Just remember that you will have to destroy in the end, we will have to do the same process of getting the pointer to the function since it is still a function from an extension:

#ifdef DEBUG
auto vkDestroyDebugUtilsMessengerEXT = (PFN_vkDestroyDebugUtilsMessengerEXT)
    vkGetInstanceProcAddr(_instance, "vkDestroyDebugUtilsMessengerEXT");

if (vkDestroyDebugUtilsMessengerEXT)
{
    vkDestroyDebugUtilsMessengerEXT(_instance, _debug_messenger, nullptr);
}
#endif // DEBUG

With the instance created we need a physical device to work with, so we will add the following class member:

VkPhysicalDevice _physical_device = VK_NULL_HANDLE;

Then we will have to query the available physical devices, we do so by calling the function vkEnumeratePhysicalDevices we will use it twice the first time to query how many devices are and a second time to populate an array of VkPhysicalDevice handles. Finally, we will iterate over it to check if it suits our needs, in this case, we don't need any device extension so we will stick to the first dedicated GPU.

uint32_t count;
std::vector<VkPhysicalDevice> devices;
  
// Query number of available devices
vkEnumeratePhysicalDevices(_instance, &count, nullptr);

if (count < 1)
{
    LOG_ERROR("Render", "Failed to find GPUs with Vulkan support");
    return 0;
}

// Query the "real"devices
devices.resize(count);
vkEnumeratePhysicalDevices(_instance, &count, &(devices[0]));

for (size_t i = 0; i < devices.size() && _physical_device == VK_NULL_HANDLE; i++)
{
    // Query device properties
    VkPhysicalDeviceProperties properties;
    vkGetPhysicalDeviceProperties(devices[i], &properties);

    // We just want dedicated GPUs
    if (properties.deviceType == VK_PHYSICAL_DEVICE_TYPE_DISCRETE_GPU)
    {
        _physical_device = devices[i];
    }
}

Now it's time to speak about queues. In Vulkan, almost any operation like drawing or uploading textures requires to submit commands to queues, and there are different types of queues named queue families, each family of queues has its own set of commands. So now we will have to check if the device supports the queues families that our program requires.

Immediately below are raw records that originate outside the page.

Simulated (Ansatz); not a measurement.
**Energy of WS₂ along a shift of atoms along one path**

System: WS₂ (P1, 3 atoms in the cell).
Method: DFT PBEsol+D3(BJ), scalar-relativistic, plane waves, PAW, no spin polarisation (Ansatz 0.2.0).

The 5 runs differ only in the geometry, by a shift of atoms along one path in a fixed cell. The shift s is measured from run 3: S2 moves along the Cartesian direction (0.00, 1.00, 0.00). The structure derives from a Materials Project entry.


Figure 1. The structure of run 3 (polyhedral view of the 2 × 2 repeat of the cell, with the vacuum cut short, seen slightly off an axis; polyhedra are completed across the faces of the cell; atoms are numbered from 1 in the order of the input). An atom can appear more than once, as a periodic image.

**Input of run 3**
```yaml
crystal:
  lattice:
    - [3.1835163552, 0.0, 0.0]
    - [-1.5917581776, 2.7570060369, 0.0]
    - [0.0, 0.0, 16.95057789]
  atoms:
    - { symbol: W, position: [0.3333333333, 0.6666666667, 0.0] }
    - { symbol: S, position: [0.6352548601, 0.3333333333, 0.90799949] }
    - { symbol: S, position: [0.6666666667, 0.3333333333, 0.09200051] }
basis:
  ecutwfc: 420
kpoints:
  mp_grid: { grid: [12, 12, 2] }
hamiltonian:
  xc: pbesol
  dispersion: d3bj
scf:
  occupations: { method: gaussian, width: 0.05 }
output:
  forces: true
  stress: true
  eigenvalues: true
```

Since we will need a couple of queues in the future and we will use the queues in different points of the program, we will make a struct to store them as a bundle and then create a class member:

struct QueueFamilyIndices
{
    int32_t graphics_family = -1;
    
    bool isValid() {
        return graphics_family != -1;
    }
};

. . . . . . .

QueueFamilyIndices _queue_indices = {};

Ok, some of you may be surprised. The first time I thought that I will be retrieving the queues directly from the driver or something like that, but that's not how it works.

We will retrieve an array with all the queue families that the driver supports, then check if that family supports the operations we want and if so, store the index of that queue in the bundle. That is why it's named QueueFamilyIndices.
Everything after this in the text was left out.